Japan economy gathers pace in first quarter as recovery takes hold
Japan's economy grew at a faster-than-expected 2.4 per cent annual pace in the January-March quarter, suggesting a recovery is gaining traction despite persisting weakness in corporate and household spending.
About two percentage points of the first quarter's growth reflected an increase in inventories stemming from the plunge in demand that followed a sales tax increase in April 2014. An increase of 7.5 per cent in housing investment also drove growth.
Overall trends for the economy are positive, said Masamichi Adachi, an economist with JPMorgan in Tokyo. Lower costs for oil and gas imports, thanks to the plunge in crude oil prices, is one big plus, he said.

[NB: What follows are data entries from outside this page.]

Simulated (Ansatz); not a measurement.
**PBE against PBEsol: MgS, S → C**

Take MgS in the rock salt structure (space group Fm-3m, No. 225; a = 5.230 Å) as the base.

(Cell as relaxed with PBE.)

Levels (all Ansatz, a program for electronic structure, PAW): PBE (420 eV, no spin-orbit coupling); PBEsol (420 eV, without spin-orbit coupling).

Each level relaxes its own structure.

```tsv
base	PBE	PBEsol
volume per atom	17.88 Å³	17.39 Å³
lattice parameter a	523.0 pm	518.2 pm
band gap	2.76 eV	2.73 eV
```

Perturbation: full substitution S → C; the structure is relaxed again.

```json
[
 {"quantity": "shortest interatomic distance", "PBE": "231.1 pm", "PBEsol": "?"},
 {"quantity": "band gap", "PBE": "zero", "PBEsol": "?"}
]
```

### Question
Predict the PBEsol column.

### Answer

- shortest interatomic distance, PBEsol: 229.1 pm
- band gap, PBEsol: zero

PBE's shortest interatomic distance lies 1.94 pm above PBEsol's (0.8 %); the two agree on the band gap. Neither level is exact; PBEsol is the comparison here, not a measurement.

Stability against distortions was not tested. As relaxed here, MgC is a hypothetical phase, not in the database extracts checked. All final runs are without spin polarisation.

"We see a huge income shift from the oil exporters to the importers like Japan," he said. A windfall for corporate profits from the yen's depreciation against other currencies is also helping.
"People's confidence is getting a little better," he said.
But there is still little sign of the kind of increase in consumer and business spending needed for a sustainable recovery, he said.
The data reduce the likelihood the Bank of Japan will opt to expand its lavish monetary stimulus at a policy meeting later this week.
The 0.6 per cent rise in GDP from the previous quarter was the second straight quarter of growth. Economists had mostly forecast growth for the first quarter at about 1.5 per cent.
Economists are divided over whether the recovery is finally on track after years of tepid growth.
The increase in private-sector inventories in the last quarter suggests persistent weakness in domestic demand. Exports also were a net drag on growth.
Public investment plunged 5.5 per cent, though real incomes rose 0.6 per cent, helping to underpin demand.
More than two years after Prime Minister Shinzo Abe launched his recovery platform heavy on monetary stimulus, two per cent inflation remains elusive; wage increases have been scant and corporations have held back on investing at home, wary of slow growth in a shrinking domestic market as the population ages and shrinks.
Abe and other leaders say sustained growth depends on companies passing on more of their rising profits to consumers in the form of bigger wage hikes.